Skip to content

Architecture

CongraphDB is a high-performance, embedded graph database designed for Node.js (via napi-rs). This document outlines the current architecture following the major refactoring.

System Overview

┌─────────────────────────────────────────────┐
│           Node.js Application              │
│  (Business logic, API endpoints, etc.)      │
└─────────────────────────────────────────────┘
┌─────────────────────────────────────────────┐
│         napi-rs Bindings Layer             │
│  (lib.rs - TypeScript ↔ Rust bridge)       │
└─────────────────────────────────────────────┘
┌─────────────────────────────────────────────┐
│            Core Layer                       │
│  ┌──────────┐ ┌────────────┐ ┌───────────┐ │
│  │Database  │ │Connection  │ │Transaction│ │
│  └──────────┘ └────────────┘ └───────────┘ │
└─────────────────────────────────────────────┘
┌─────────────────────────────────────────────┐
│            Query Engine                     │
│  ┌─────────┐ ┌──────────┐ ┌─────────────┐  │
│  │ Parser  │ │ Binder   │ │ Executor    │  │
│  │ (nom)   │ │(semantic)│ │ + Operators │  │
│  └─────────┘ └──────────┘ └─────────────┘  │
└─────────────────────────────────────────────┘
┌─────────────────────────────────────────────┐
│      Table & Index Layer                   │
│  ┌──────────┐ ┌──────────┐ ┌────────────┐  │
│  │NodeTable │ │RelTable  │ │IndexManager│  │
│  └──────────┘ └──────────┘ └────────────┘  │
└─────────────────────────────────────────────┘
┌─────────────────────────────────────────────┐
│            Storage Engine                   │
│  ┌──────────┐ ┌──────────┐ ┌────────────┐  │
│  │ Buffer   │ │Storage   │ │    WAL     │  │
│  │ Manager  │ │Manager   │ │  Manager   │  │
│  └──────────┘ └──────────┘ └────────────┘  │
└─────────────────────────────────────────────┘
┌─────────────────────────────────────────────┐
│         .cgraph file + .wal file           │
│         (Persistent storage)                │
└─────────────────────────────────────────────┘

High-Level Architecture

The system is organized into several key layers:

1.1 Core Layer (src/core)

  • Database: The main entry point. Manages shared state (Catalog, StorageManager, BufferManager).
  • Connection: Handles session state, transaction scope, and query execution entry points.
  • Transaction: Implements ACID properties through a transaction manager and WAL.

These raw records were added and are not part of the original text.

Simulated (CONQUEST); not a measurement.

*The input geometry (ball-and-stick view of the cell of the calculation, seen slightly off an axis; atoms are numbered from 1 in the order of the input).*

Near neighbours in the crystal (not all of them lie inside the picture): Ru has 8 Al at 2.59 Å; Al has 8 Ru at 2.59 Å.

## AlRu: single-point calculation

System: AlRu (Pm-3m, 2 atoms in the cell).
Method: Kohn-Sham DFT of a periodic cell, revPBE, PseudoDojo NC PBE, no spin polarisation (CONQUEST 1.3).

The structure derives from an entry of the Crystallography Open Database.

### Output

1.2 Storage Layer (src/storage)

  • BufferManager: Manages page caching and disk I/O.
  • StorageManager: Handles page-level access to data files.
  • Catalog: Persists schema information (Node and Relationship table definitions).
  • WAL (Write-Ahead Log): Ensures durability and atomic commits.

1.3 Table & Index Layer (src/table, src/index)

  • NodeTable: Manages node records and property columns.
  • RelTable: Manages relationship records, connecting source and target nodes with specific types.
  • IndexManager: Coordinates secondary indexes (HNSW, Hash) for fast property lookups.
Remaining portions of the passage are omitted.